The intelligent drill string system may provide data transmission
rates of up to 2 megabits/sec. Accordingly, transmission of data at
high speeds supports high resolution MWD/LWD tools and provides
instantaneous control of down-hole mechanical devices, for example,
expandable stabilizers. Each device may be defined as a node with a
unique address and may gather or relay data from a previous node
onto a next node. The flow of information between devices may be
controlled, for example, by network protocol software and hardware.
Because each node is uniquely identifiable, the location where
events occur along the length of the well can be determined and
modeled. Data may be transmitted both upwards and downwards from
the measurement nodes, regardless of circulation conditions,
thereby allowing transmission of downhole data to the surface,
transmission of commands from the surface to downhole devices, and
transmission of commands between downhole devices.

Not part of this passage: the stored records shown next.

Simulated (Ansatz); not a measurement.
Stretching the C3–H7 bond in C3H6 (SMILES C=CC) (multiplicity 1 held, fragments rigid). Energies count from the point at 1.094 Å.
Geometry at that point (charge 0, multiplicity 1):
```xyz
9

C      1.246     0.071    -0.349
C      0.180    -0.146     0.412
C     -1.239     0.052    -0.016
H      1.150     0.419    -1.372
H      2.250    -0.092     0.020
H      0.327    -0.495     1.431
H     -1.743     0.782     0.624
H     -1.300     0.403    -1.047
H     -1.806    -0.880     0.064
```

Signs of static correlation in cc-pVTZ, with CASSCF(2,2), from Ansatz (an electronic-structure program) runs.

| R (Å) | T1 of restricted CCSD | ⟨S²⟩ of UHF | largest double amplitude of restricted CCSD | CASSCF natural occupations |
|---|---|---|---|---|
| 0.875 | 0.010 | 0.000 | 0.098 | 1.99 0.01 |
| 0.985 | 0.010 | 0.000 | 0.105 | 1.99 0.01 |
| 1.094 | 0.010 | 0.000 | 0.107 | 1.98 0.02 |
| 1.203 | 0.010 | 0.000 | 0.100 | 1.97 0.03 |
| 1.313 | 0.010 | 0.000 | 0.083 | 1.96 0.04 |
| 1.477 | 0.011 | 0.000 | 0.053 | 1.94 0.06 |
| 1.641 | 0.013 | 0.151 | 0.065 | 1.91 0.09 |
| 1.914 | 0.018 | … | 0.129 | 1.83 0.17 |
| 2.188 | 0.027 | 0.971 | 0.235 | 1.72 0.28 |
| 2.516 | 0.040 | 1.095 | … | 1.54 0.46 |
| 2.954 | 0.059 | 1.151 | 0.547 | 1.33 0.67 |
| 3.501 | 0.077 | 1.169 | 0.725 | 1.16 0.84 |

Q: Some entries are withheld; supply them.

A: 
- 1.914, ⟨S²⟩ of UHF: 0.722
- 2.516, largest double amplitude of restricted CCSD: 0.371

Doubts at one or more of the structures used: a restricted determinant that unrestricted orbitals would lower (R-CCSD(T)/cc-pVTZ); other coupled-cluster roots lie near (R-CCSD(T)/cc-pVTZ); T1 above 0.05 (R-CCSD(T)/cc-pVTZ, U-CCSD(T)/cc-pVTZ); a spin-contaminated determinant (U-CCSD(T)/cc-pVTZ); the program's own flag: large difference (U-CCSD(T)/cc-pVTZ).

[0169] Aspects of embodiments of the invention, may be implemented
on any type of computer regardless of the platform being used. For
example, as shown in FIG. 19, a computer system 960 that may be
used in an embodiment of the invention includes a processor 962,
associated memory 964, a storage device 966, and numerous other
elements and functionalities typical of today's computers (not
shown). Computer system 960 may also include input means, such as a
keyboard 968 and a mouse 970, and output means, such as a monitor
972. Computer system 960 is connected to a local area network (LAN)
or a wide area network (e.g., the Internet) (not shown) via a
network interface connection (not shown). Those skilled in the art
will appreciate that these input and output means may take other
forms. Additionally, computer system 960 may not be connected to a
network. Further, those skilled in the art will appreciate that one
or more elements of the aforementioned computer system 960 may be
located at a remote location and connected to the other elements
over a network.
[0170] Embodiments of the invention may provide one or more of the
following advantages. Embodiments of the invention may be used to
evaluate drilling information to improve drilling performance in a
given drilling operation. Embodiments of the invention may be used
to identify potential causes of drilling performance problems based
on drilling information. In some cases, causes of drilling
performance problems may be confirmed performing drilling
simulations. Additionally, in one or more embodiments, potential
solutions to improve drilling performance may be defined, validated
through drilling simulations, and selected based on one or more
selected drilling performance criteria. Further, methods in
accordance with one or more embodiments of the present invention
may provide analysis and monitoring of a drilling tool assembly. In
particular, embodiments of the present invention have particular
applicability to dynamically controlling vibrations of a drilling
tool assembly.
[0171] Advantageously, one or more embodiments of the present
invention provide a method for dynamical vibrational control of a
drilling tool assembly. In this embodiment, a vibrational control
device may be assembled to a drilling tool assembly to reduce the
vibration of the drilling tool assembly. A vibrational control
device in accordance with an embodiment of the invention may be
actuated in response to a predicted vibration from a simulation of
the drilling tool assembly.
[0172] Advantageously, one or more embodiments of the present
invention may improve the fatigue life of tubulars in the BHA and
drill string by minimizing or reducing vibrations and minimizing
surface wear on tubulars and cased hole wellbore intervals
attributed to excessive lateral movement and vibration. One ore
more embodiments of the present invention may enhance performance
of other BHA components such as MWD, LWD, rotary steerable tools
(push and point), other drive tools (PDM and turbine). These
benefits may be achieved through analysis and determination of tool
design and placement in assembly so as to reduce vibrations (modes
and levels) as per drilling specifics of programs, formation
characteristics and/or directional considerations.
[0173] While the invention has been described with respect to a
limited number of embodiments, those skilled in the art, having
benefit of this disclosure, will appreciate that other embodiments
can be devised which do not depart from the scope of the invention
as disclosed herein. Accordingly, the scope of the invention should
be limited only by the attached claims.